Run, friend, run!

I recently heard a message on running the race of faith faithfully. We are encouraged to run with our eyes set the finish line, looking for the prize. It was a message of encouragement, urging us to keep ourselves from the ways of the world, although we’re still being in it and reminding us of the tremendous cost the Lord Yeshua paid for us on the cross.

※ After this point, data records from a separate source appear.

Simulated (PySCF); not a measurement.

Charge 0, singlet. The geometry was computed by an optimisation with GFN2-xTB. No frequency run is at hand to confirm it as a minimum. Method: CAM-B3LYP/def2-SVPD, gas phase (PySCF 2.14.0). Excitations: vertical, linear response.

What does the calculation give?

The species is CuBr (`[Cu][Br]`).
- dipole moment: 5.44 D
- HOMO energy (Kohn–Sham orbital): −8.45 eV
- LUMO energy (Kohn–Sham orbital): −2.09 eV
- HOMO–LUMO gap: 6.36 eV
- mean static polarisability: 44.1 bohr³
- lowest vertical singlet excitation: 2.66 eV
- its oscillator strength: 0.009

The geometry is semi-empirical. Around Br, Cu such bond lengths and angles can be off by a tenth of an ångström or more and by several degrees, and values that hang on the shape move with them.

I have been thinking of this concept of a race since hearing the message. The book I am currently reading also reminds the readers of a very fundamental, yet transforming truth – the Lord Yeshua died for all our sins, past, present and future. He did it not because we are worthy or deserve another chance, but because He loves us and wants us to be with Him forever. As I read this book and ponder on the message I heard, I think of the movie “Forrest Gump”. Forrest was a young boy, who had braces on his legs because he couldn’t walk straight, let alone run. During one incident, when some children came to hit him and pick on him, his friend told him “run, Forrest, run!”. As his friend kept yelling that, he kept going faster and faster, looking ahead, until his legs started running and the braces broke off, allowing him to outrun the group of kids who wanted to hurt him. 

Just like Forrest’s leg braces, our past can hinder our walk, can hinder our race if we let it. It keeps popping up and pointing a finger at us. Perhaps your past haunts you and doesn’t give you rest. You did things you shouldn’t have, whether as a believer – knowing you shouldn’t be doing those things, or before you got saved and now you look back with shame and disgust at those things in which you once took pleasure and delight. Perhaps you know that God forgave you, but somehow your sense of guilt won’t allow you to forgive yourself. That is a wrong understanding of God’s grace. God’s morality is higher than ours. If He forgave you for murdering His only Son, would He not forgive you for what you have done in your life? 

You might say to me “well, you never lived in the world. You grew up in a believing family, never tasted those things. If you only knew what I’ve done, you would be looking back with shame and disgust as well”. To that I would answer that truly, I never lived “in” the world in the sense of experiencing everything the world has to “offer” concerning the lust of the flesh, lust of the eyes and the boastful pride of life (1 John 2:16). By God’s grace, I grew up in a believing home that taught me the ways of the Lord from a young age. But, despite that, I had my struggles. I have feelings, emotions and thoughts like you, which are not always pure or pleasing to the Lord. But, I make every effort to submit them to God in repentance, knowing He is just to forgive and cleanses me from all unrighteousness (1 John 1:9).

If you feel you still have “braces” on your legs that prevent you from running His race as you should, God can free you from them. He can free you from the guilt and shame, from memories and pain of the past. God promised in His word that there is no condemnation for those who are in the Lord Yeshua (Romans 8:1). You are a new creation and God wants you to run the race looking forward, to Him, not back to where He took you from. 

Where do you see yourself in a few years? What do you see yourself doing? In the words of the message I heard, “where are you running to?” And as Forrest Gump said, “from that day on, if I was going somewhere, I was running!” It would be nice to join him, but even more so to join with the multitudes who are pressing on, despite the impediments and weights that slow us down.